Is there a need for a dedicated video search engine? People on Internet usually prefer to use just one search engine?
Search is all down to relevance and accuracy. The existing search engines were developed for text search and are optimized for textual web pages. Video search engines are optimized for analyzing all the components – moving pictures and sounds. This is where the technology from Blinkx comes into play. Our technology literally watches and listens to the video. We are able to understand frame by frame what is inside that video. That understanding allows us to deliver higher accuracy level and position on the video searching.
But Google and MSN type companies have also added video search capabilities.
If you look at Google for example, its focus on video search is around searching their own video content from YouTube and a little bit of external content. Yahoo has a video search engine which they acquired 8 years ago. That has never pushed on the front page because the accuracy is low. There have been products in the video space but not truly video search engines.
The only big player having a true video search engine is AOL. AOL got it by acquiring Truveo 3 years ago. But even AOL has not really pushed video search capabilities because Truveo is also dependent on reading and analyzing text rather than looking at the video content itself. For all these reasons the average user using text search engine isn’t really finding the videos they want.
How does your search engine really crawl the videos? I mean how is the visual analysis carried out?
We have a web spider which basically crawls the web. Every time it finds a web page it analyses the page for a video and if it finds video files on that page it goes further looking at how that video is positioned and analyses it from a visual point of view. Based on that it extracts words or text around that, which seem relevant to the video: things like titles, descriptions, tags, etc.
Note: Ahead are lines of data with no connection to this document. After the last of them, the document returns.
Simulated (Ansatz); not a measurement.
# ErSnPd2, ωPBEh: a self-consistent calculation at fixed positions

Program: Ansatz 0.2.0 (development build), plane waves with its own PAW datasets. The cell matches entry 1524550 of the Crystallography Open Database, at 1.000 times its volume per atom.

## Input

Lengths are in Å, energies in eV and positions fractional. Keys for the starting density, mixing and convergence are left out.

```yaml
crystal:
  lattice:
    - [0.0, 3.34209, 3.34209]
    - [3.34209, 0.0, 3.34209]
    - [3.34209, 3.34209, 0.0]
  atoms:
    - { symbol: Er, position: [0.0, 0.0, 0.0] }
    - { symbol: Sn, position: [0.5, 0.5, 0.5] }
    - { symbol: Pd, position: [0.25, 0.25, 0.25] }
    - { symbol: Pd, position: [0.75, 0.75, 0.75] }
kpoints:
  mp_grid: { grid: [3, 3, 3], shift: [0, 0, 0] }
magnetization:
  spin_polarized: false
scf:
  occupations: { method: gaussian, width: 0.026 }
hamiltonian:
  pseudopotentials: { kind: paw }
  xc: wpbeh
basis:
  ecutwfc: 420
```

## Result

Once that is done, our software plays back that video. It is similar to a human being watching that video. We literally sit back and press the play button. When the video plays, the Blinkx system analyses the visual elements. It looks at things like text on the screen, it can also do some limited facial recognition as well that can spot the faces of famous people. Other than this we also analyze the speech track of the video. That helps in knowing the words spoken in the video.
We check all this information - text, visuals, speech - and combine them into a single conceptual record about the video. It checks what the video seems to be about, what the main context is that is all indexed into a search engine index. So when you come along with your search, you can do exact search to all these conceptual records we have.